The State of Arizona has asked the Supreme Court of the United States to hear a challenge to the State of California’s taxation of nonresident members of California LLCs and nonresident shareholders of California corporations.  The crux of the dispute relates to California’s “doing business” tax on all entities that conduct business in the State.  The tax is a flat $800 for limited liability companies and is a minimum of $800 for corporations.  Arizona asserts that California’s aggressive efforts in taxing nonresident passive investors violates the Due Process Clause and the Commerce Clause of the U.S. Constitution.  If the Court decides to hear the case, a ruling in Arizona’s favor would have an unquestioned impact on the state and local taxation of nonresidents.

The Due Process Clause requires that there be definitive “minimum contacts” between the state and the person, property, or activity it seeks to tax.  Arizona argues that where cross-border investment is passive, there are insufficient “minimum contacts” between a nonresident and the in-state business to support California’s jurisdiction to tax.  In its filed brief, California counters by stating that the “minimum contacts” analysis requires a careful case-by-case review of the relevant facts.  For this reason, the action brought by Arizona, California maintains, is an ill-suited vehicle for such a Due Process Clause challenge.

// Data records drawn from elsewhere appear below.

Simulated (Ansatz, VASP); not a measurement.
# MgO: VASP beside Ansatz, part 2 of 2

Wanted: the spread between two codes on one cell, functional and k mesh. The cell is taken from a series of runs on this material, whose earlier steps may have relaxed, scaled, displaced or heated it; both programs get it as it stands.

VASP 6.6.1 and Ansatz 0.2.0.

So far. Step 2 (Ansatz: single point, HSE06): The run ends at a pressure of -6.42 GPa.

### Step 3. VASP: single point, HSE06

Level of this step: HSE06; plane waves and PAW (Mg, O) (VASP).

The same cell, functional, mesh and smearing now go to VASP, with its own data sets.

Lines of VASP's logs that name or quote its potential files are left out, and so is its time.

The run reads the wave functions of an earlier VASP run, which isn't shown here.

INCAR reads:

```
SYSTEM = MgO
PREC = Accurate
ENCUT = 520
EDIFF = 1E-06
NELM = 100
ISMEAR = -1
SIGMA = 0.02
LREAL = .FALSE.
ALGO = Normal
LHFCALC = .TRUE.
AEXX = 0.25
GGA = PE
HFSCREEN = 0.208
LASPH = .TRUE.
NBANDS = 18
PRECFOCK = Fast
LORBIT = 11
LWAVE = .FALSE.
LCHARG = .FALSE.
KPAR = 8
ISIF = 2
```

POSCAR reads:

Under the Supreme Court’s Commerce Clause jurisprudence, a state tax will survive scrutiny if there is a “substantial nexus” between the activity subject to tax and the taxing state and the tax is “fairly related” to the services provided by the taxing state.  Arizona claims that California’s taxation of nonresident passive investors in California LLCs and corporations violates the Commerce Clause because there is a distinction between the activities of the nonresident passive investor and those of the active California business.  California argues that the required Commerce Clause approach, like that of the Due Process Clause, requires a highly-factual examination of each individual case.  As a result, California contends that the Court should reject Arizona’s request for a bright-line rule.

Assuming that it agrees to hear this case, the Court’s recent holdings in Wayfair v. South Dakota and Kimberley Rice Kaestner 1992 Family Trust may shape the required constitutional analysis.  In Wayfair, the Court ruled that the Commerce Clause’s “substantial nexus” mandate does not require that a taxpayer be physically present in the taxing state.  The Court made clear that substantial nexus exists “when the taxpayer avails itself of the substantial privilege of carrying on business” in the taxing state.  On its face, the Court’s reasoning in Wayfair would tend to support Arizona’s Commerce Clause challenge.  After all, it cannot be disputed that Arizona-based passive investors in California LLCs and corporations do not “avail [themselves] of the substantial privilege of carrying on business” in California.

The focus of the dispute in Kaestner Trust was whether North Carolina could tax income earned by a nonresident trust.  North Carolina asserted its authority to tax the nonresident trust based solely on the fact that a trust beneficiary resided in the state.  The nonresident trust contended that the Due Process Clause was a bar to the exercise of North Carolina’s tax jurisdiction.  The Supreme Court unanimously agreed.  The Court reasoned that there must be a definitive link between the in-state beneficiary and the trust assets to support North Carolina’s efforts to tax the income from such assets.

The Court’s holding in Kaestner Trust buttresses the arguments made by Arizona in its challenge to California’s “doing business” tax.  In Kaestner Trust, the Court made clear that there must exist a constitutionally-recognizable nexus between the in-state contact and the object of the tax.  The mere existence of a contingent economic connection was insufficient to satisfy the Due Process Clause in Kaestner Trust.  Arizona makes conceptually similar arguments in its filing.

It remains to be seen whether the Supreme Court will accept Arizona’s challenge.[1]  In the event the Court does entertain argument, however, the resulting holding in the case will undoubtedly have national implications.  Stay tuned.


[1] The Court has asked U.S. Solicitor General Noel Francisco to file a brief with his recommendation on whether the Court should hear Arizona’s constitutional challenge.  The Solicitor General authored a brief in support of South Dakota in Wayfair in which he argued that the Commerce Clause was not a bar to the imposition of the sales tax where the nonresident retailers maintained a “pervasive and continuous virtual presence” in South Dakota.  A close reading of the Wayfair decision makes clear that the Court gave great weight to the Solicitor General’s arguments.  For example, in support of its holding, the Wayfair Court upheld the imposition of the tax based on the “continuous and pervasive virtual presence” of the taxpayers.